Toronto, Ontario – March 24, 2026 Velox Energy Materials Inc. (TSXV: VLX) (“Velox” or the “Company”) is pleased to announce that is has completed a non-brokered private placement financing (the “Private Placement”) of 89,296,272 units of the Company (the “Units”) at a price of $0.035 per Unit, for gross proceeds of up to $3,125,369.52.
Each Unit consisting of one common share in the capital of the Company (each, a “Common Share”) and one common share purchase warrant (a “Warrant”). Each Warrant will be exercisable to acquire one additional Common Share at a price of $0.05 for a period of 24 months from the date of issuance, in accordance with TSX Venture Exchange policies.
The net proceeds of the Offering will be used to fund the evaluation and due diligence of potential resource opportunities consistent with the Company’s existing business strategy, current project commitments, regulatory, professional and corporate administration costs, and for general working capital purposes. None of the proceeds will be used for investor relations service providers or payments to non-arms length parties. No new insiders have been created, nor will any change of control occur as a result of the closing of the financing.
All securities issued pursuant to the Private Placement will be subject to a statutory hold period of four months and one day from the date of issuance, in accordance with applicable securities laws.
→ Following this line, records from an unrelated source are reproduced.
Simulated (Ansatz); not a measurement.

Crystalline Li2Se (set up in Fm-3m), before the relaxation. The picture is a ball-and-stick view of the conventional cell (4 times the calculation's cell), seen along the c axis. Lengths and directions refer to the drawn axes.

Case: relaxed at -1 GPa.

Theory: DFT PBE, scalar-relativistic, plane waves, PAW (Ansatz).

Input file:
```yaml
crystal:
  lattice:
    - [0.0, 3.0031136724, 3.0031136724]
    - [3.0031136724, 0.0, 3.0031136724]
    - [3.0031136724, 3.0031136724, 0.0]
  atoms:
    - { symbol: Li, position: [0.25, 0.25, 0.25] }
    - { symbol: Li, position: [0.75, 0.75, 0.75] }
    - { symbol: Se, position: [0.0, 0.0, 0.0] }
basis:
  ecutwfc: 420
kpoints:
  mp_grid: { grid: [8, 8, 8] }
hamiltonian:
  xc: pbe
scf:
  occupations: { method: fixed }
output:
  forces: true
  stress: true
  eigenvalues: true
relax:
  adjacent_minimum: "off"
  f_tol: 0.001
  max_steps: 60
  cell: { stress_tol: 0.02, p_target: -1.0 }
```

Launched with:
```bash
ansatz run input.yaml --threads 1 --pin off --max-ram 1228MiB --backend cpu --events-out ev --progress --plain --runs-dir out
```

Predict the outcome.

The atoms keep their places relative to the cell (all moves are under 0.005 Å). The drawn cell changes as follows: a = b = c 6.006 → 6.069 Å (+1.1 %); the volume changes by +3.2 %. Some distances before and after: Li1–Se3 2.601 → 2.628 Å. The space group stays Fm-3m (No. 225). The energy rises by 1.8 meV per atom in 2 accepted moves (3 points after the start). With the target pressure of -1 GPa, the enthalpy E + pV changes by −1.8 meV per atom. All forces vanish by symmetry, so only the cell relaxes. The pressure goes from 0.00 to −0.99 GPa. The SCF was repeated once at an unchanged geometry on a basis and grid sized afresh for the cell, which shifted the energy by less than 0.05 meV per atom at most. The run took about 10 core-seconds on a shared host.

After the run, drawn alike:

A director of the Company has participated in the Private Placement for 3,796,272 units and such participation constitutes a related party transaction within the meaning of Multilateral Instrument 61-101 – Protection of Minority Security Holders in Special Transactions (“MI 61-101”). The Company intends to rely on the exemptions from the formal valuation and minority shareholder approval requirements of MI 61-101 pursuant to Sections 5.5(a) and 5.7(1)(a), as neither the fair market value of the Units to be issued to insiders, nor the consideration for such Units, exceeds 25% of the Company’s market capitalization
In connection with the Private Placement, the Company will pay a finder’s fees of 6% cash and 6% finders warrants (“Finders’ Warrants”) to Argonaut Securities Pty Limited. Each Finder Warrant entitles the holder to acquire one common share at a price of $0.05 per share for a period of 24 months from the Closing Date.
Approved by the Board of Velox Energy Materials Inc.